The Georgia O’Keeffe Museum Examines the Movement’s American Force
SANTA FE, N.MEX. – Since the last decades of the Nineteenth Century, the term “modern” has been used to characterize numerous but widely divergent developments in the arts in America. “Eye of Modernism” brings together a stunning collection of 64 works on paper by American artists, dating from the 1890s to 2000, each of which has been considered part of the Modernist movement that spanned the Twentieth Century.
The works on display were made by a wide variety of American artists, including Stuart Davis, Charles Demuth, Richard Diebenkorn, Arshile Gorky, Philip Guston, Carl Holty, Jasper Johns, Willem de Kooning, John Marin, Robert Motherwell, Georgia O’Keeffe, Philip Pearlstein, Everett Shinn, John Sloan, Joseph Stella and Andy Warhol. Many pieces have been selected from the extensive collection of works on paper owned by the Milwaukee Art Museum, but others have been lent by private collectors specifically for this exhibition.
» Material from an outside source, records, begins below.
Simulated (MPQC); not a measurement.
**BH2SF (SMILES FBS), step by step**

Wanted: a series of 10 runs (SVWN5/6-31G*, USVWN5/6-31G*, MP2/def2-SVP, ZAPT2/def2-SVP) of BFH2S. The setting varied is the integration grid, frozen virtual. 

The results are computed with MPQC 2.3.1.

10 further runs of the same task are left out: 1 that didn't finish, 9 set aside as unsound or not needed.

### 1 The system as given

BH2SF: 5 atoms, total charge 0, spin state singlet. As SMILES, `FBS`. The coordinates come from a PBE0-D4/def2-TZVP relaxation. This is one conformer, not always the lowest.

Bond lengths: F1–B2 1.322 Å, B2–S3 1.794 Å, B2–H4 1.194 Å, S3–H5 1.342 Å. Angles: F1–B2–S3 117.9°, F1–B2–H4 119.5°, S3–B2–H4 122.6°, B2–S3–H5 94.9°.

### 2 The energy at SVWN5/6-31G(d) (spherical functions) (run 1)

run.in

The primary mission of the Georgia O’Keeffe Museum is to perpetuate the legacy of Georgia O’Keeffe. But “Eye of Modernism,” organized by museum curator and noted O’Keeffe scholar Barbara Buhler Lynes, is the fourth exhibition held at the museum since 1999 that addresses ideas related to a broader study of American Modernism and to the exploration of O’Keeffe’s place with this phenomenon. As such, this exhibition will be one of several at the museum in 2001 on view simultaneously with exhibitions composed from the museum’s permanent collection.
The exhibition runs through September 4 and will be housed in several of the museum’s galleries. Paintings from the permanent collection will be on view in the rest of the museum.